Mapping the shores of the solar neighbourhood

The solar neighbourhood is still an unexplored frontier, due to difficulties in disentangling nearby stars from distant background objects; Boris Gäensicke aims to carry out the first census of all stars near the Sun

The 350,000 stars within the solar neighbourhood mainly fall into two categories: stars on the main sequence resemble brighter or fainter versions of our Sun, whereas white dwarfs are the burnt-out cores left behind by main-sequence stars that reached the end of their lives.

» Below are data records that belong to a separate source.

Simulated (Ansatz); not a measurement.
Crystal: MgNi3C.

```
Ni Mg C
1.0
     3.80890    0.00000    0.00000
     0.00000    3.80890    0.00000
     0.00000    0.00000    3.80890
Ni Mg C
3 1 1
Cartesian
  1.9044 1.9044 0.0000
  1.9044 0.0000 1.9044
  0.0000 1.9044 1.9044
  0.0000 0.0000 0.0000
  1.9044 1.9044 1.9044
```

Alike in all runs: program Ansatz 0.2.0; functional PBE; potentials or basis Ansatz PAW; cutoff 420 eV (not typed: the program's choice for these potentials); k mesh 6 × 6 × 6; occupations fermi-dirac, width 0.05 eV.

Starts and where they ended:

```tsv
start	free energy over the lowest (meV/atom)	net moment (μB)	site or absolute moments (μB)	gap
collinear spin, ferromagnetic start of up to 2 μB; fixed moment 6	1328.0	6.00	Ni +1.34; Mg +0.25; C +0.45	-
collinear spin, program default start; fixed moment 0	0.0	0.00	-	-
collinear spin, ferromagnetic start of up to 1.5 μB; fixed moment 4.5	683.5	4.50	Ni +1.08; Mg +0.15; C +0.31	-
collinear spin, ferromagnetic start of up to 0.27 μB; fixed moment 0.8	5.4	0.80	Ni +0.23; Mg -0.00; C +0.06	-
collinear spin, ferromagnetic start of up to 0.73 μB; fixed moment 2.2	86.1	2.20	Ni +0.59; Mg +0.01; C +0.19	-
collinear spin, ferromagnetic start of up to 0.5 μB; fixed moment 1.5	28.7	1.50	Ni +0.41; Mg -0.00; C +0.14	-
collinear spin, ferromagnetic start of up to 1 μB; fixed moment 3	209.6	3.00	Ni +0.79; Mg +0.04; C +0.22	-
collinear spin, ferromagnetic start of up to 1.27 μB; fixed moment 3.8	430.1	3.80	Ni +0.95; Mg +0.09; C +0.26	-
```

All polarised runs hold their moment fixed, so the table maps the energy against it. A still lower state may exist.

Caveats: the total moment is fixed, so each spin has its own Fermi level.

The Sun and its planets live in a small patch of the Milky Way known as the solar neighbourhood, stretching out just a few percent of the distance to the Galactic centre. It is precisely at our doorstep that we find, by definition, the brightest and closest examples of all kinds of stars and planets, which hold an enormous scientific potential to develop our understanding of the birth, life, and death of stellar and planetary systems. And yet, the solar neighbourhood has remained one of the last unexplored frontiers of astronomy, due to the difficulty in disentangling nearby stars from more distant background objects and the lack of facilities able to obtain detailed observations of a sample of stars which are sparsely scattered  over the entire sky. 

New instruments both in space and on the ground now enable us to overcome these historic limitations. The Gaia satellite mission of the European Space Agency is, for the first time, accurately mapping the positions and distances of over one billion stars. I have used the Gaia results to identify 350000 stellar systems within 325 light years of the Sun. 

Within this project, I will begin the next, more challenging step: measuring the masses, temperatures, chemical abundances, and ages of these stars. I will obtain the necessary data with new spectrographs capable to observe hundreds to thousands of stars at once. These instruments are mounted on telescopes located on mountain tops in Chile, New Mexico, Arizona, and on La Palma, giving access to the northern and southern skies.

Once completed, this study will represent a complete census of the stars within the solar neighbourhood: those recently born, those that died many billions of years ago; stars that live in solitude, stars which give rise to planetary systems, and stars born in binaries, some of which undergo cataclysmic interactions. Ultimately, it will shape our view of how both the Sun and the Earth fit within the tapestry of the Universe.